Bias and morphing remain challenges in face biometrics, but measures are improving
A pair of the most pressing risks to the effectiveness of face biometric systems were under the microscope during the final day of last week’s International Face Performance Conference 2022.
The morning session on demographics and security was moderated by Patrick Grother. He also delivered the first presentation, on NIST IR 8429, which is currently in draft form but near official completion. The document sets out a method for summarizing demographic differentials, which in biometrics are often referred to as bias. With regulations increasingly incorporating requirements to assess bias, the method could soon be widely cited and used.

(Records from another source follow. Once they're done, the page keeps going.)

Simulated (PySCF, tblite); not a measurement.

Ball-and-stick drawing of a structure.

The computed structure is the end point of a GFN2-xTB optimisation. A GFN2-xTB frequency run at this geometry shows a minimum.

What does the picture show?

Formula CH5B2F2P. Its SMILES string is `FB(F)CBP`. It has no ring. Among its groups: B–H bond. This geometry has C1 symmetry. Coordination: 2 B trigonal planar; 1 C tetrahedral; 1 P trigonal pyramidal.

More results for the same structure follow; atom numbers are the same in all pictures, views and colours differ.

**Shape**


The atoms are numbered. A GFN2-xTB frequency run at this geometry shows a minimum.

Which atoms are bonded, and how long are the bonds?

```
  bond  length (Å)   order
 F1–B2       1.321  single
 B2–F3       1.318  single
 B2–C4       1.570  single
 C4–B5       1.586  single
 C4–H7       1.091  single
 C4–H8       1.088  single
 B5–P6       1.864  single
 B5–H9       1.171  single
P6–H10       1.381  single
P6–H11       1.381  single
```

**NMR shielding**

Interestingly, NIST research shows that facial recognition systems in some cases are more often unsuccessful matching (by false non-match rate) women, but the reverse is true in 12 to 15-year-old and 16 to 18-year-old age groups.
“You can see these numbers often trending in the right direction,” Grother says. “But not always; some developers don’t seem to have paid any attention to that.”
This method is being standardized in ISO/IEC 19795-10, which John Howard of SAIC discussed in the following presentation. Howard compared the Fairness Discrepancy Rate and Inequity Rate models of fairness developed by the Idiap Institute and NIST, respectively. These observations informed the creation of the Gini Coefficient model.
He proposes Pareto Optimization as a way of optimizing both fairness and overall performance.
More data, however is needed, especially in operational situations, like images collected from CCTV feeds. More models would help too.
Yevgeniy Sirotin and Howard presented research on feature vector clustering as a method of addressing broad homogeneity effects. This is an effect found in face biometrics much more than in other modalities, which makes intuitive sense, but also means work on assessing the issue is still in its early stages.
This is important, as Sirotin points out, because criminals attempting to beat a face biometrics system know to spoof a given person’s face with one that is demographically similar.
Michael King from the Florida Institute of Technology brought in the role of the labels used in datasets, and false biometric classifications.
Stephanie Schuckers and Keivan Bahmani presented progress of a CITeR longitudinal study on matching the faces of children as they age. The Young Face Aging dataset was collected from 231 subjects over the course of 3 years, with images taken every 6 months. Using this dataset with common matchers indicated that the best matchers reach viable accuracy rates when analyzing high-quality samples.
The afternoon session on day three of IFPC 2022 was moderated by Mei Ngan of NIST, and focussed on face morphing.
Matjaž Torkar of Slovenia’s Ministry of the Interior presented real-world examples of face morphing. The phenomenon appears to have begun in 2020, when multiple passengers on the same flight were caught. They had successfully passed through e-gates, but one was caught by an alert Polish border guard. Those holding morphed passports were seeking refugee status in Canada, and paid between 15,000 and 30,000 Euros.
Ngan shared NIST’s FRVT MORPH results, which are not encouraging. More accurate algorithms tend to be particularly vulnerable. Morph detection systems are showing progress, however.
Matteo Ferrara of the University of Bologna noted that ABC gates use multiple frames to match the face presented to the passport. Different strategies are used by different vendors to decide which frame to use.
A team of academics discussed morph generation techniques, and then Kiran Raja of NTNU reviewed the state of the art of morph attack detection.
The event concluded with a presentation from Frøy Løvåsda of Norway’s National Police Directorate on the ability of humans to detect face morph attacks. The research was part of the iMARS project, and shows that performance varies very widely. So does how long the human assessment takes, with little or no correlation between the time spent and success rate. Encouragingly, people seemed to get better with practice.
More research is planned, and potentially certification for high-performing examiners.